“Cinema Stephanie” Blogette Vol. III, No.3 (May 2019)
Can You Ever Forgive Me? (based on a true story)
(U.S.A., 2018, Fox Searchlight Pictures, 106 min, R.; Directed by Marielle Heller)
(Viewed at BFI London Film Festival Oct. 2018 & second time on DVD to review, May 2019)
Note: Available at Amazon to purchase or view.
It’s 1991, 3:30 am in New York City (NYC). A rather haggard and apparently unhappy woman, the insolent and irreverent writer Lee Israel (Melissa McCarthy), toils in an office cubicle clearly annoying a co-worker who exclaims “we’re not allowed to eat or drink in here.” Uttering an expletive response overheard by someone in authority Lee is summarily fired. Grumbling as she chugs down her drink (scotch to be sure), dumping the ice in waste bin, she packs up and departs.
Cut to a typical NYC apartment. Dawn is breaking with morning light revealing unpleasant pests, lack of housekeeping indicative of hard times financially and emotionally, iconic pink Princess telephone on the bedroom night stand reflects art director’s finesse. The feline presence of a commanding cat called Jersey connotes a lonely habitat. The dubious scene is set for Can You Ever Forgive Me? tale of a once highly successful writer turned forger and her struggle to survive. It’s early winter, yet sultry mood with the lilting music and lyrics “Thought of You (and couldn’t sleep) Last Night” as opening titles appear and as a prelude to the deceptive story to be revealed. Day becomes night as Lee performs ablutions staring in the bathroom mirror her angst builds. She walks the dusky streets ultimately arriving at a pedantic and pretentious party in the home of her literary agent Marjorie (Jane Curtin) and the fun begins. Or is it really fun?

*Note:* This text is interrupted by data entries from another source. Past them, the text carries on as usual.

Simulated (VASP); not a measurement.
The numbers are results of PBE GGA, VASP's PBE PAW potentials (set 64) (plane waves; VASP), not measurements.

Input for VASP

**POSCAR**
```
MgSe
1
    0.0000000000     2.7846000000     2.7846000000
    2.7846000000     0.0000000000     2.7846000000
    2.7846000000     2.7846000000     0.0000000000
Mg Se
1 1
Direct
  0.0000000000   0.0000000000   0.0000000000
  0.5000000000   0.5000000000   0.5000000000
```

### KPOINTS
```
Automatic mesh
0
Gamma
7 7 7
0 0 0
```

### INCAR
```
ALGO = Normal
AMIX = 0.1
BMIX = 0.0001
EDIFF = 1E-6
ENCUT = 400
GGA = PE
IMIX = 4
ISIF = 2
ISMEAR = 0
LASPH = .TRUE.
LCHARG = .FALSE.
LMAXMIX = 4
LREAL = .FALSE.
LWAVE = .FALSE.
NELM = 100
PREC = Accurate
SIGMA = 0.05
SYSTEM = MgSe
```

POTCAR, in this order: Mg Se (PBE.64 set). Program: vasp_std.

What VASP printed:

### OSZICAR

The usually comically cast McCarty portrays the wryly witty “anti-heroine” with verve and defensive vulnerability in a tour de force performance deserving of every accolade garnered, including Academy Award® nomination for Best Actress. She’s a revelation in this dramatic role and one hopes to see more casting of this impressive actress in that context.
Lee appears to have passed her prime and elusive fame, and on the skids owing months in back rent. She cherishes Jersey who is the incentive for her to bring in some bucks when the vet won’t treat the ailing animal until an overdue invoice is paid. Knocking back scotch (sometimes with soda) isn’t really helping, though fuels Lee’s spirit (no pun intended) and how she reconnects with former acquaintance, charming Brit Jack Hock (Richard Grant, duly honored with Oscar® nod for best supporting actor among other well deserved praise) of an afternoon at a local bar. Their inebriated rapport suffices for closest human companionship she’s had in a long time. Theirs is a unique co-dependence that serves them well, then back fires.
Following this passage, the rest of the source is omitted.